I'm going to be in the minority I guess. I myself am a sahm. My DH works 5-6 days a week 12 hours if they let him. He works nights and when he gets home if he is hungry he will ask me to make him something to eat. I make it, why because he has just been working 12 hrs what did I do while he was working, I was asleep.  Like you posted this:If I make dinner (which is all the time, no I don't mind that) he refuses to get up and make his plate. 

If you are already serving plates what is so difficult to also serve his? I make dinner for the kids and will sometimes make something completely different for DH and myself. If I am busy doing something DH does help out. He folds laundry without being asked, he will offer to get me something if he happens to be doing something in the kitchen. My DH took care of himself for a long time before we met. He works hard for me to stay home and because I love and care about him I do things for him. He doesn't "expect" it from me.

kayleesmom42328
by Bronze Member on Mar. 14, 2016 at 12:44 AM
Stop fixing his plate! Stop making him sandwiches! Stop getting him something to drink! Stop doing things for him!!! If he gets hungry he will get up & get it himself. Same if he is thirsty!

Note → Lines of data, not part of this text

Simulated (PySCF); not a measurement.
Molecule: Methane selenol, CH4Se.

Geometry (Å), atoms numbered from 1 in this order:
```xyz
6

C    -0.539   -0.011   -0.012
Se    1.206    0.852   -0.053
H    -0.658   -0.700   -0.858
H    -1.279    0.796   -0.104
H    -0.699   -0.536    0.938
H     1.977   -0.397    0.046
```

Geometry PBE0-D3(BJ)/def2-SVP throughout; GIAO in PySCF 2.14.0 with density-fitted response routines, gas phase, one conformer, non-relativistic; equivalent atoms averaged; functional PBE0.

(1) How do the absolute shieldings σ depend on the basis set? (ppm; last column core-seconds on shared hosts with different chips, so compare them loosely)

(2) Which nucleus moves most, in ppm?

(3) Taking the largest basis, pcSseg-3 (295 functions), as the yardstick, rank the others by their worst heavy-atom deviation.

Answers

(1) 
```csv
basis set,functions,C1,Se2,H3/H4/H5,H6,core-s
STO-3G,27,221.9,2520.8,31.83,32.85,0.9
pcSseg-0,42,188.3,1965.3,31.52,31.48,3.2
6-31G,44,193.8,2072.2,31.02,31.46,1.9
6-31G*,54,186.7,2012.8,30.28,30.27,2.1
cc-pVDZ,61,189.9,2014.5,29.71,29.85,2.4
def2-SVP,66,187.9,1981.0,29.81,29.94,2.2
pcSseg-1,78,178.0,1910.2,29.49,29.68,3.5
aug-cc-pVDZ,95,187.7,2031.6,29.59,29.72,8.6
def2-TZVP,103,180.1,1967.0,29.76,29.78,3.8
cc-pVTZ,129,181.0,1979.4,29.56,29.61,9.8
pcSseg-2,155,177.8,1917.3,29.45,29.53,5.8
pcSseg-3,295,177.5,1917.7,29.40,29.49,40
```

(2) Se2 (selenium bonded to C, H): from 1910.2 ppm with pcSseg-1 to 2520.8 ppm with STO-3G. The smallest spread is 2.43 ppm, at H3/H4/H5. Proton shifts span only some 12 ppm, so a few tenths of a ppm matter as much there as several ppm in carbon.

Does your family eat meals together at the dining room table or does he eat in the living, bedroom, den? Let him know that from now on all meals will be eaten at the table as a family.
A couple of my husbands friend used to be just like you husband. Their wives would wait on them hand & foot. It was funny & annoying watching them jump when one of the guys wanted something. It didn't matter if their children need something, the guys always came first. You would have thought they were children too. When dh & I met I let him know before our first date that I was nobodies maid & he wanted a maid he could go find someone else. When I met his friends his girlfriend asked me if he had put me in my place yet? I was pissed! I asked what do you mean? She said has he told you how things are going to be. When they left dh & I had a long talk, I let him know that no one puts me in my place. That I am no ones maid.
I fix dh plate sometimes & he fixes mine. We don't tell each other to or expect the other to. If one of us is getting something to eat or drink we ask "would you like something while I'm up?" Dh never tells me to fix him anything. He would be waiting a long time! I am a sahm. Dh work 2 shift. He is only home for supper on Sunday. He usually cook that day because I cook all week & he likes cooking Sunday dinner. Sometimes we cook together. I don't expect dh to do the laundry (other than his work clothes because they are nasty & he tells me don't touch them.), he helps sweep & mop if I busy with one of our 3 kids, he helps with the dishes (his choice), I do the vacuuming, dusting, bathrooms, yard work, homeschool our 5 yr old. Dh sees how much I do & he helps when he's home to make things easier. We have a 2, 3 & 5 yr old so it's not always easy trying to do everything by yourself.